As with Spielberg’s classic sci-fi film Close Encounters Of The Third Kind the scientists have to try to find a way to communicate with the aliens. In Close Encounters the breakthrough came with music, here it is smoke signals of a kind and drawings. Arrival also delivers a message about the countries of the world working together and cooperating in the name of bettering humanity and ensuring the future of the planet. Ten special effects companies have worked on the visuals, but the special effects and CGI here are unobtrusive and serve the material rather than overwhelm it. Carlos Huante’s design for the creatures gives them a strange, surreal and otherworldly quality. The film also plays around with concepts of time and space, and will leave many scratching their heads.
Arrival is the fifth film from French-Canadian director Denis Villeneuve, but it is not as compelling nor as accessible as either Prisoners or his war on drugs thriller Sicario, which was my film of the year for 2015. Villeneuve is an intelligent filmmaker and this is a thoughtful and atmospheric meditation on alien intelligence and communication rather like the classic 1951 film The Day The Earth Stood Still than a slam bang alien invasion action thriller.

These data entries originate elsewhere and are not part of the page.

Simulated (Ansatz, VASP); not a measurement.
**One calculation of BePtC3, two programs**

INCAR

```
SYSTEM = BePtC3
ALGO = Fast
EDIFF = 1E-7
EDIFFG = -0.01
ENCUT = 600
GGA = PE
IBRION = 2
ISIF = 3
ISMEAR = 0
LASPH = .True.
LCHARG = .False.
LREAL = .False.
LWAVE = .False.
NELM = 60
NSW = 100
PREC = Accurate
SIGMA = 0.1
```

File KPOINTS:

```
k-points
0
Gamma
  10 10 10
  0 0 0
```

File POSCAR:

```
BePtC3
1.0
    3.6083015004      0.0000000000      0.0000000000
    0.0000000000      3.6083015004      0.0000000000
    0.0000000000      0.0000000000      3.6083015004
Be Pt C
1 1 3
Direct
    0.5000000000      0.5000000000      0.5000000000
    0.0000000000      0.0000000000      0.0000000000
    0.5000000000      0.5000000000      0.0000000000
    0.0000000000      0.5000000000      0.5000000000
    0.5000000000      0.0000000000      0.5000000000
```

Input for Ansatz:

Adams and Renner worked together in American Hustle and they have a great chemistry here that elevates the material. Adams has an intelligence and strength that shapes her character, but her personal demons also lend an air of vulnerability and fragility. She brings a tremendous amount of emotional substance and heart to the material. Renner has recently been cast in big budget action films like The Avengers, but here he plays against type delivering a more a more low key performance. However, one can sense that there is a lot of restrained energy within his character here, and that Renner wants to do something a bit more physical. Forest Whitaker lends his formidable presence to the film through his performance as Colonel Weber, who is charged with trying to communicate with the aliens, and he also brings gravitas to the role.
The film has been shot by Bradford Young (Selma, A Most Violent Year, etc), who gives the material a beautiful surface, and whose lensing of the intimate flashback sequences gives the film the look and feel of a latter day Terrence Malick drama. Johan Johannsson’s intense but intimate instrumental score further enhances the mood.